StarWind Virtual SAN: Feature Configuration Guide for Scale Out on VMware vSphere [ESXi]
- March 12, 2019
- 12 min read
- Download as PDF
Annotation
Relevant products
StarWind Virtual SAN (VSAN)
Purpose
This document outlines how to reconfigure existing 2-node Hyperconverged setup with VMware vSphere by adding an additional node into configuration and getting a 3-node configuration with 2-way active-active StarWind VSAN replication. It’s assumed that StarWind HA devices (DS1 and DS2) and corresponding datastores are already created. One more StarWind HA device will be added as a part of reconfiguration and corresponding datastore (DS3) will be created in VMware vSphere.
Audience
This technical guide is intended for storage and virtualization architects, system administrators, and partners designing virtualized environments using StarWind Virtual SAN (VSAN).
Expected result
The end result of following this guide will be a fully configured 3-node high-availability ESXI-based setup.
Prerequisites
StarWind Virtual SAN system requirements
Prior to installing StarWind Virtual SAN, please make sure that the system meets the requirements, which are available via the following link:
https://www.starwindsoftware.com/system-requirements
Recommended RAID settings for HDD and SSD disks:
https://knowledgebase.starwindsoftware.com/guidance/recommended-raid-settings-for-hdd-and-ssd-disks/
Please read the StarWind Virtual SAN Best Practices document for additional information:
https://www.starwindsoftware.com/resource-library/starwind-virtual-san-best-practices
Solution diagram
The idea behind scale-out is to grow both storage and compute power by adding additional nodes instead of adding disks, CPUs, NICs, or RAM to individual systems.
The diagram below illustrates the network and storage configuration of the 2-node Hyperconverged Scenario with VMware vSphere. The article on how to deploy a 2-node Hyperconverged Scenario with VMware vSphere could be found at the link below:
https://www.starwindsoftware.com/resource-library/starwind-virtual-san-vsan-configuration-guide-for-vmware-vsphere-esxi-7-vsan-deployed-as-a-controller-virtual-machine-cvm-using-web-ui/
The diagram below illustrates the resulting network and storage configuration of the 3-node deployment with 2-way active-active StarWind VSAN replication:
1. ESXi hypervisor should be installed on each host.

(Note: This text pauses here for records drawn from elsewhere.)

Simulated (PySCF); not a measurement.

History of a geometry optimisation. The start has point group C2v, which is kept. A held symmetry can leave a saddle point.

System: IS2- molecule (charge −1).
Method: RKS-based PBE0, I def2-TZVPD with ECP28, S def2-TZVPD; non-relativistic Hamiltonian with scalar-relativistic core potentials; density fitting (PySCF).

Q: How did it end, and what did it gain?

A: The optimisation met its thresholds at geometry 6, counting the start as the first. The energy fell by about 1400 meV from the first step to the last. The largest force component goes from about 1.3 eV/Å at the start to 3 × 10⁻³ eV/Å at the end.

2. StarWind VSAN should be installed on the Windows Server operating system deployed as VM on each host.
3. The hosts should have additional network interfaces to the connection the Host 2 to the Host 3 and the Host 1 to the Host 3 for iSCSI and Heartbeat traffic.
4. On each node, network interfaces to be used for Synchronization and iSCSI/StarWind heartbeat should be in different subnets and connected directly according to the network diagram above. Here, the 172.16.10.x, 172.16.11.x, 172.16.12.x subnets are used for the iSCSI/StarWind heartbeat traffic, while the 172.16.20.x, 172.16.21.x, 172.16.22.x subnets are used for the Synchronization traffic.
NOTE: Do not use ISCSI/Heartbeat and Synchronization channels over the same physical link. Synchronization and iSCSI/Heartbeat links can be connected either via redundant switches or directly between the nodes.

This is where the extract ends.